The Binpac Parsing Functions
This is where understanding how binpac interfaces with Zeek’s C++ code can seem extremely vague. Binpac will allow you to run functions on each of the parsed record types, if they are detected. What this means is that binpac will parse data, and in our case it will check 500 bytes to see if the structures we defined could fit in there. In most cases, as long as the image is bigger than 500 bytes, this will be true. So when binpac determines a “JPEG_Header” has been detected, it will automatically pass it to a processing function if that processing function has been defined for that record type. You do not need to tell Zeek to do this. We are going to create a processing function in “jpeg-analyzer.pac” for the record type “JPEG_Header” called “proc_jpeg_header”. Make your “jpeg-analyzer.pac” file be the following content:
%extern{
#include “Event.h”
#include “file_analysis/File.h”
#include “events.bif.h”
%}
%header{
%}
%code{
%}
refine flow File += {
function proc_jpeg_header(h: JPEG_Header): bool
%{
DBG_LOG(DBG_FILE_ANALYSIS, “TRYING TO PROCESS A JPEG!!!”);
if ( file_jpeg_marker )
{
DBG_LOG(DBG_FILE_ANALYSIS, “PROCESSING A JPEG!!!”);
int markers[] = { 0, 1, 2, 3, 4 };
for (int m: markers)
{
RecordVal* dh = new RecordVal(BifType::Record::JPEG::JPEGMarker);
dh->Assign(0, val_mgr->GetCount(${h.markers[m].marker_val}));
dh->Assign(1, val_mgr->GetCount(${h.markers[m].length}));
dh->Assign(2, new StringVal(${h.markers[m].data}.length(), (const char*) ${h.markers[m].data}.data()));
dh->Assign(3, val_mgr->GetCount(m));
mgr.QueueEventFast(file_jpeg_marker, {
connection()->bro_analyzer()->GetFile()->GetVal()->Ref(),
dh
});
}
}
DBG_LOG(DBG_FILE_ANALYSIS, “DONE PROCESSING A JPEG!!!”);
return true;
%}
};
refine typeattr JPEG_Header += &let {
proc : bool = $context.flow.proc_jpeg_header(this);
};
The file above defines a function called “proc_jpeg_header”. The mere existence of this function with a “JPEG_Header” argument causes binpac to send every parsed “JPEG_Header” into this function without you having to tell it. This is important because you can then further process the JPEG_Header from this point before Zeek is involved. In our example, we are creating a Zeek record value that we are going to pass to the event “file_jpeg_marker”, then fire the event. This makes the data parsed with binpac available for further processing in scriptland, which is the next section, below.
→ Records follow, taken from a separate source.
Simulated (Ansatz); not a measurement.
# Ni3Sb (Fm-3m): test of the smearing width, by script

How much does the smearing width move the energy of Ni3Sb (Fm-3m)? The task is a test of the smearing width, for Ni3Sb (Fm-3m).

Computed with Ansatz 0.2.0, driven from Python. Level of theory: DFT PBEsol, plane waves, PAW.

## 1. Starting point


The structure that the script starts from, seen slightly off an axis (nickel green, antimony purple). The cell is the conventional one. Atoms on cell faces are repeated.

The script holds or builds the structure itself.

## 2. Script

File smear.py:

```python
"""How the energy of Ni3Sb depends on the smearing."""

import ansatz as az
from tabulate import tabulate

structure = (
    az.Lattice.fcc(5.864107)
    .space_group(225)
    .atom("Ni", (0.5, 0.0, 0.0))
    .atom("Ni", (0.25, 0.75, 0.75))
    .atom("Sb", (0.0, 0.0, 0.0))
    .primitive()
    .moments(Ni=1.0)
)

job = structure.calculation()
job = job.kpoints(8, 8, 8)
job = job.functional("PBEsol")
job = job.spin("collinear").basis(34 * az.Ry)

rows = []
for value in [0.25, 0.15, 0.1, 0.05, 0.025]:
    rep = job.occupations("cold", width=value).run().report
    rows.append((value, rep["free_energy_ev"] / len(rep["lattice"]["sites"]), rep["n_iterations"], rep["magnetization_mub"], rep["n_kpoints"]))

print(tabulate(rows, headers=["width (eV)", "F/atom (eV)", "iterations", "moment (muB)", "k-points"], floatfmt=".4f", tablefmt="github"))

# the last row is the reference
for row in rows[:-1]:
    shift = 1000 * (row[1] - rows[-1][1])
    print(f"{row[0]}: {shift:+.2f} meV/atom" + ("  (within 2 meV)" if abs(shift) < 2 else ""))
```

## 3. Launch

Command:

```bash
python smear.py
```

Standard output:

Create The “file_jpeg_marker” Event Handler
We can now add logic through Zeek scripts to parse the inbound “file_jpeg_marker” events. It will be much easier to parse the binary data through Zeek scripts rather than tedious C++ byte manipulation. The following code in scripts/base/files/jpeg/main.zeek will handle the new JPEG events:
module JPEG;
export {
redef enum Log::ID += { LOG };
type Info: record {
## Current timestamp.
ts: time &log;
## File id of this portable executable file.
id: string &log;
total_bytes: count &log &optional;
width: count &log &optional;
height: count &log &optional;
jfif_major: count &log &optional;
jfif_minor: count &log &optional;
comment: string &log &optional;
};
## Event for accessing logged records.
global log_jpeg: event(rec: Info);
## A hook that gets called when we first see a JPEG file.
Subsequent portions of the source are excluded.